Completion of $\mathbb{Q}$ under trivial absolute value

Question

i have a basic question on completions.

Define the trivial absolute value $|\cdot|_0$ on $\mathbb{Q}$ by $|x|_0 = 1$ if $x\neq 0$ and by $|0|_0=0$.

Is it true that the completion of $\mathbb{Q}$ under $|\cdot|_0$ is again $\mathbb{Q}$? If so, how can you prove it?

My attempt: We want to show that $\mathbb{Q}$ is complete under the trivial absolute value, so take any Cauchy sequence of rationals... then i don't see why its limit is again in $\mathbb{Q}$.

Thanks in advance!

Answer 1

The idea is to see what a Cauchy sequence is under the trivial absolute value. Indeed, note that $|\cdot|$ takes only two values, $1$ and $0$. Therefore, if $a_n$ is Cauchy, there exists $N$ such that $n,m > N \implies |a_n - a_m| < \frac 12$ so $a_n - a_m = 0$ is forced i.e. $a_n = a_m$.

Hence, all Cauchy sequences are eventually constant i.e. there is some $N$ such that after $N$ terms the sequence looks like $a,a,a,a,a,a...$ for some $a$. Now it is obvious what the limit of such a Cauchy sequence is : it is $a$ itself, and since $a$ belongs to the sequence it belongs to the rational numbers, rendering $\mathbb Q$ complete.

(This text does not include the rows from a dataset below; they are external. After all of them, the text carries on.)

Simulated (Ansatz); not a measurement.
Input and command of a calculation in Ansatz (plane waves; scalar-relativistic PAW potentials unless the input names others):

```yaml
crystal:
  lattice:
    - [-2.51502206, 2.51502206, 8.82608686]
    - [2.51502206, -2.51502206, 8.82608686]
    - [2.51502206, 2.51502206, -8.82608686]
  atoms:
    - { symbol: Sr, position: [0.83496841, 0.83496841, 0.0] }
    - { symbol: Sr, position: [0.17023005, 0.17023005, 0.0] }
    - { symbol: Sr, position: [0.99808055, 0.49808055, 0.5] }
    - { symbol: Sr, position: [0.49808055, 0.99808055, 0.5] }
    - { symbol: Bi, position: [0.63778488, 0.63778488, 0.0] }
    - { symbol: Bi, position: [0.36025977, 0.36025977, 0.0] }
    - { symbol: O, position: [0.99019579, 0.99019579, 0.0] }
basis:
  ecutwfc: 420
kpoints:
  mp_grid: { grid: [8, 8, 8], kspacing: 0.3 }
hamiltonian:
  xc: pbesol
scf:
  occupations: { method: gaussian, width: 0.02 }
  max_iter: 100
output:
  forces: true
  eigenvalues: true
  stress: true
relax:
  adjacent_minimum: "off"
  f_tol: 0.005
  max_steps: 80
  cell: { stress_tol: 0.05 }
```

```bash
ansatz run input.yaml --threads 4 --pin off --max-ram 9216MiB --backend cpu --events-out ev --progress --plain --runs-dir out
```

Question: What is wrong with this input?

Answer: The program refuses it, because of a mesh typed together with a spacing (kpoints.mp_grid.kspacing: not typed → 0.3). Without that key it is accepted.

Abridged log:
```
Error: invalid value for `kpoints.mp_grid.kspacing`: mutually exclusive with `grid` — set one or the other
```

Of course, nothing special about $\mathbb Q$ : the trivial norm is complete on any (non-empty) set, since the same argument will apply.

Answer 2

Because there is a $p\in\mathbb N$ such that$$(\forall m,n\in\mathbb{N}):m,n\geqslant p\implies|x_m-x_n|<1\implies x_m=x_n.$$That is, the sequence becomes constant after a certain point and therefore it converges to that constant.